All of the people who share Jiu-Jitsu mats at Gracie Miranda share something in common: They love martial arts. What brought them there, however, is different for everyone.
There are many reasons for kids (and adults) to train Brazilian Jiu-Jitsu (BJJ). Some do it for self-defense, some do it to keep active, some do it for socializing and others simply do it because it’s fun.
If you’re a parent considering what activities to sign your kid up to, you may be overwhelmed with options. You may not even truly know what Jiu-Jitsu even is! That’s OK.
What you need to know is that Jiu-Jitsu is a self-defense system that utilizes grappling rather than striking. No punches, no kicks! That grappling predominantly takes place on the ground, which makes BJJ different to the likes of wrestling and Judo.
Here’s why it’s a good idea for kids to train Brazilian Jiu-Jitsu.
It’s designed for smaller people: Brazilian Jiu-Jitsu is all about using technique and timing rather than strength and power.
It was crafted in large part by Helio Gracie, who was smaller and weaker than his older brothers. Helio modified Judo techniques to accommodate his relative weakness, and the end result became BJJ. This famous quote from Helio Gracie encapsulates the ethos of the martial art:
“Always assume that your opponent is going to be bigger, stronger and faster than you; so that you learn to rely on technique, timing and leverage rather than brute strength.”
It would be a lie to say that size and strength are not advantages in BJJ, or in self-defense scenarios. But BJJ gives kids (and adults) the tools to overcome those disadvantages.
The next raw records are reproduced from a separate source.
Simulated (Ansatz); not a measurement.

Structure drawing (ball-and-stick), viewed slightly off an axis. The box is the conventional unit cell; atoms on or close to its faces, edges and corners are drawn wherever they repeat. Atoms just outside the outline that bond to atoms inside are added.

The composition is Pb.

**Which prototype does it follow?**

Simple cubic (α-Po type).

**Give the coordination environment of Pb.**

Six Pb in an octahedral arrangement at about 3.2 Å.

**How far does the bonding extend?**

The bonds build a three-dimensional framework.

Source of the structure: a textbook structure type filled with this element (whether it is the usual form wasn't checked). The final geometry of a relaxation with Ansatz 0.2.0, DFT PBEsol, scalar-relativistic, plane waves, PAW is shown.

That makes it a great defense against bullies: Kids will have to master BJJ techniques if they want to successfully apply them on larger Jiu-Jitsu practitioners. However, the degree to which techniques need to be mastered goes down when those maneuvers are being applied on untrained aggressors – such as schoolyard bullies.
BJJ gives kids self-defense options: Jiu-Jitsu is especially helpful for kids’ self-defence because of the range of options it gives your child. BJJ teaches kids how to break grips and free themselves from the grasp of a larger aggressor. It also teaches them how to subdue an opponent in a manner that keeps them safe but does not harm the aggressor. In extreme circumstances, submission locks can also be used.
Other martial arts also provide effective self-defense, but not the same degree of choice. Stiff punches and kicks work, but can cause grievous injuries. That may be called for in some drastic circumstances, but not always.
It’s healthy and fun: We know it’s good to get kids moving, but traditional forms of exercise like walking, running or swimming can sometimes be boring. Sports of all kinds are great answers to this conundrum, as they’re primarily fun but also provide rigorous exercise.
Jiu-Jitsu is no exception. Once kids are old and comfortable enough, they’ll regularly spar with others in their age group. It’s a full-body workout that builds important core muscles and works the cardiovascular system. Unlike most other sports, it doesn’t require an entire team to play with. And best of all, kids get great exercise all while learning valuable self-defense skills.
Kids make lifelong friends: BJJ may not be a team sport, but that doesn’t mean children don’t make friends. Dozens of kids from all over the Sutherland Shire train at Gracie Miranda. Your child will meet and socialize with them all.
Friendships forged on the mats tend to be friendships that last a long time!
Kids learn about life: BJJ will obviously teach your girl or boy self-defense techniques, but that’s not all they learn. Jiu-Jitsu is difficult to master, and doing so takes many years. The journey that takes a person of any age from beginner to intermediate to black belt is one that teaches traits that may be even more important than BJJ techniques.
Dedication. Resilience. Tenacity. Persistence.
You’ll need these skills to succeed in Jiu-Jitsu. But it’s not that these are prerequisites, it’s that practicing BJJ imparts and reinforces these attributes. It’s possible that your child will learn and master self-defense techniques but never get a chance to use them.
It’s different for the mental and emotional skills that BJJ imparts, like the ability to set goals and deal with failure. Everyone needs those skills, and Jiu-Jitsu is a fun, satisfying way to learn them!